Optical backplanes - Route 66
This detour looks at what's being done with optical backplane systems and when we can expect them to arrive.
Backplanes can be a data path bottleneck, and designers are increasingly concerned about data rates. Recent product introductions with 40 G Ethernet have turned up the heat even more. Talk about optical backplanes as a solution has been bantered about for decades. Using optics in backplanes has been seen as a way to overcome the limitations of copper-based implementations for EMI and bandwidth. Much research has been conducted over the years, but why has optical not gained any traction in commercial backplanes? How close are we to seeing widespread deployment of optical backplanes?

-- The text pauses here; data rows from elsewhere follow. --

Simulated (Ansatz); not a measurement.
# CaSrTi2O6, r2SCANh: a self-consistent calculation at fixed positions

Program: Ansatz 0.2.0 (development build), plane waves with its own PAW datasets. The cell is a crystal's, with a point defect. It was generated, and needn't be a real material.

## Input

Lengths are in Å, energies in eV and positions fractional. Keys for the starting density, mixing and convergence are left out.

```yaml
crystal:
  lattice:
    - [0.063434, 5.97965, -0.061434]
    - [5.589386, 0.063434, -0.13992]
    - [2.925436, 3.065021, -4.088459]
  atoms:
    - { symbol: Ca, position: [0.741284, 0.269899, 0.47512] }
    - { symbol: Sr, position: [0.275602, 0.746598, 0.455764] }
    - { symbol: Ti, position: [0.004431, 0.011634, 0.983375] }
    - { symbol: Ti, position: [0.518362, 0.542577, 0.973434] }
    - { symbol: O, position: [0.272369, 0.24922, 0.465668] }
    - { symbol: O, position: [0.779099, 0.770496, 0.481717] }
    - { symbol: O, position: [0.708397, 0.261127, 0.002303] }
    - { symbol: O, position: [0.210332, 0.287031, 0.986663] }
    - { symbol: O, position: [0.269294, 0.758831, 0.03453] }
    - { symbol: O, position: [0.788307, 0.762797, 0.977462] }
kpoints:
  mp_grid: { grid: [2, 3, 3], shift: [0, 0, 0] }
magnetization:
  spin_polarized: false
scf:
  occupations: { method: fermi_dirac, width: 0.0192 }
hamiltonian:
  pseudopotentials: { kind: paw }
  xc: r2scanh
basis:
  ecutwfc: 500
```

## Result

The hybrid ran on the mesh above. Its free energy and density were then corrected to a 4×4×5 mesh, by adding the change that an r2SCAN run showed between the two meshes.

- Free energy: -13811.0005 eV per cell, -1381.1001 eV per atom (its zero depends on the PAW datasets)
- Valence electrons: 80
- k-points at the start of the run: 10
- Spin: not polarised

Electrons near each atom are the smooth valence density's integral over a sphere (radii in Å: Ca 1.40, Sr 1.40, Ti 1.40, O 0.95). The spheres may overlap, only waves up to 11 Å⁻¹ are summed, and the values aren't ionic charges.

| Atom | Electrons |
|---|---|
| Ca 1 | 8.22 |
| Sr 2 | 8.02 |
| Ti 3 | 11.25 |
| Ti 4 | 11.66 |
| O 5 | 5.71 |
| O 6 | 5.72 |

While the VME product manager at the Motorola Computer Group, some of my earliest discussions involving optical backplanes were with Ray Alderman, Executive Director of VITA, back in the early 1990s. We discussed how great it would be to have a combination of copper and optical traces, copper for the low-speed control signals and optical for the high-speed data paths. We knew that we wanted to see an optical pathway for the data streams, but we were not sure which serial protocols would be used. Serial switched fabrics were virtually nonexistent except in very high-cost, proprietary implementations in specialized supercomputing. A VITA committee even developed a “photonic” architecture sometime around 1993 (Figure 1).
But a lot has changed since then. Serial switch fabrics are implemented in computing systems of all types, becoming ubiquitous in embedded computing and replacing parallel buses in many new applications. The cost and miniaturization of components have been reduced. What has not changed is the physics of bending light through the backplane/blade transition zone.
Types of implementations
Two camps of thinking exist on how optical interconnects should be implemented on a backplane: 1) waveguides embedded in the backplane; or 2) optical fiber meshes that connect via an overlay on the back.
Waveguides are much more difficult to implement. Embedding waveguides in the backplane itself is a costly challenge, and then the connection to the blades is a problem for which a cost-effective solution has not been found. Embedded waveguides have the advantage of being a much cleaner installation – no fiber cables to deal with in the chassis – but at the same time, you give up a substantial amount of flexibility in how the optical paths are routed from slot to slot. It is a fixed configuration that cannot be easily modified to accommodate changing or varying needs. The HP Innovates sidebar examines an interesting proposal for embedded waveguides (see Sidebar 1).
Meshes eliminate a lot of the waveguide challenges. Meshes can be constructed to route signals in very specific configurations that meet application needs. They present some cabling issues for the rear of a chassis, for instance, routing I/O through the backplane, but system architects have defined specific regions within the backplane that are reserved for optical signal routing.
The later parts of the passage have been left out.